Wednesday, August 31, 2011

Expression vs. Experience

by Deren Hansen

Why do we write?

Because we have something to say, ideas to share, and emotions to express. Because we need to be heard.

Why do we read?

Is it because we want to hear what someone else has to say?

Or listen to the ideas they want to share?

Or feel the emotions they want to express?

Well, not exactly. That is, most of us wouldn't put those things at the top of the list of reasons why we read.

As writers, one of the best ways to find stories is to, "mind the gap." In the real world, friction arises where things meet. In the world of stories, conflict arises where differing expectations meet.

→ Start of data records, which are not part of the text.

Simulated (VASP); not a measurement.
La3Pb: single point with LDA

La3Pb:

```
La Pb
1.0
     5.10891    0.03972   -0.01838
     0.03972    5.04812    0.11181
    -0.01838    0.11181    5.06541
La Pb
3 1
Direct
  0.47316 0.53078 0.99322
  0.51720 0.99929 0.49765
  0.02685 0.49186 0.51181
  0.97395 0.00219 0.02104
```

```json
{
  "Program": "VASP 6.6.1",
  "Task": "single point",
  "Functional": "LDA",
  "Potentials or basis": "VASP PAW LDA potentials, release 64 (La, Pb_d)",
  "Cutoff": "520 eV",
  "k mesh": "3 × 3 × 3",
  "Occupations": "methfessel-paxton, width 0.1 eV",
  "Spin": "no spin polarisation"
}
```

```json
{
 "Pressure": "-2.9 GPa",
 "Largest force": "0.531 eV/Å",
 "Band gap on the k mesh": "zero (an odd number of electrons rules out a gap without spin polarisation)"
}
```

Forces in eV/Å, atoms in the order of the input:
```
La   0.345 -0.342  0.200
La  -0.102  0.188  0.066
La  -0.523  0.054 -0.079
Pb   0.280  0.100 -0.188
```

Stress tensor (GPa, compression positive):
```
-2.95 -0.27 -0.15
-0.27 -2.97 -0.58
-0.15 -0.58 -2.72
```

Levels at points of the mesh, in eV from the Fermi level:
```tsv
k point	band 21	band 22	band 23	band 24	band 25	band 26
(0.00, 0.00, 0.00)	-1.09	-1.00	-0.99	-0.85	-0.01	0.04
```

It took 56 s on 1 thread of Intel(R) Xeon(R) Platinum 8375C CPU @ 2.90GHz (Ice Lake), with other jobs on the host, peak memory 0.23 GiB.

Did you notice the gap, or potential for conflict, here between writers and readers?

And how, in our stories, do we resolve the problem created by a gap?

Someone must bridge the gap. One or both of the parties must adjust their expectations until they're in-line with the realities of the situation.

I suppose there are writers of such celebrity that people do, truly, want to hear what they have to say simply because they say it. That's not me, and I'm willing to bet it's not you. So given that there's a gap between one writer and many readers, who needs to change?

Fundamentally that advice to stop worrying about expressing yourself as a writer and focus on delivering compelling experiences to your readers is as fundamental as Dale Carnegie's advice to talk in terms of the other person's interest. Your readers only care about what's in it for them.

Editor Victoria Mixon expressed the difference between expression and experience in a post on the Write to Done blog: 
Writing fiction isn’t expressing yourself, it’s creating an experience for your reader. 
And yet we all write because we love it. Right? I’m not sitting here at my desk thinking about you. I’m actually sitting here thinking about me, about the fact that I know something important and I want you to get a kick out of learning it from me. Which leads me inevitably to admit that the reader is the only one in this relationship who counts. I might very well have something you need, but if you don’t want it I’ve done all this work for nothing. Not only that, but you’re not here just for what I know, you’re here for the experience of learning it, and even more than that you’re here for the indescribable magic that happens when you find yourself sandwiched between what you’re learning and how you feel about learning it. That’s the magic that changes a reader’s life. And the writer’s job is working that magic.

Deren blogs daily at The Laws of Making.


Scott said...

Sometimes, I think, we read and write for the same reason: for the entertainment of a good story, whether it comes from a page or our own head. There are plenty of other reasons, as you mentioned, but sometimes it just comes down to that. Writing is an awful lot of work to get to a story, but if it doesn't entertain me, it won't entertain you.

Julie Daines said...

As a reader, I also believe it all comes down to a good story. How many times have we read a book where the execution is lacking or the writing is lousy, but because the story is so compelling, we read on and love it anyway? It happens all the time. A good story that is also well-written, now that is a gem indeed!

Paul West said...

I agree the story needs to be compelling or it won't be read, but how many of us can set ourselves aside and just write a compelling story. There's got to be a little of us, our thoughts, our desires, our opinions, etc., in every story we write.

I started writing with a goal in mind - to express my opinions and morals. I soon found, however, that as Daren has expressed, if I expect to be read, the story must come first and be compelling. But I still can't see how I cannot express my opinions and morals as I write. It's what I am and what makes my writing mine and not someone else's.

Scott said...

Agreed. There are only so many stories, but they become more interesting because of the writer's personality and the issues that he or she adds to the story.

I started writing a lot back in Jr. High because I had trouble finding books I liked during the transition from kid books to more grown up stories, so I made up my own stories. I think I still write because I like to entertain myself with the stories. But my writing group can tell you that certain themes show up in just about everything I write. We talked about this recently.

Expressing those ideas has never been my (conscious, at least) reason for writing, but they are, I hope, an asset to my stories.

Deren Hansen said...

Writing is clearly about expression. Voice, that elusive magic, is intimately tied to who you are.

Given those inescapable facts, the dichotomous question I asked in the title is really about your primary purpose in writing: what is it you think you'll accomplish with your literary undertaking?

The eye-opener for me was that if it's all about you, you'll have a hard time finding and keeping an audience. If it's about your readers and something they might enjoy, then it's a very different (and far more enjoyable) ball game.

Scott said...

My hope is that if I write something that entertains me, it will entertain others as well. If I have any higher goal, I guess it's to help turn boys on to reading in that mg/tween/ya age group when boys don't like reading, by giving them something they enjoy. But I really don't think about that while I'm writing. I just want to have fun with a new story.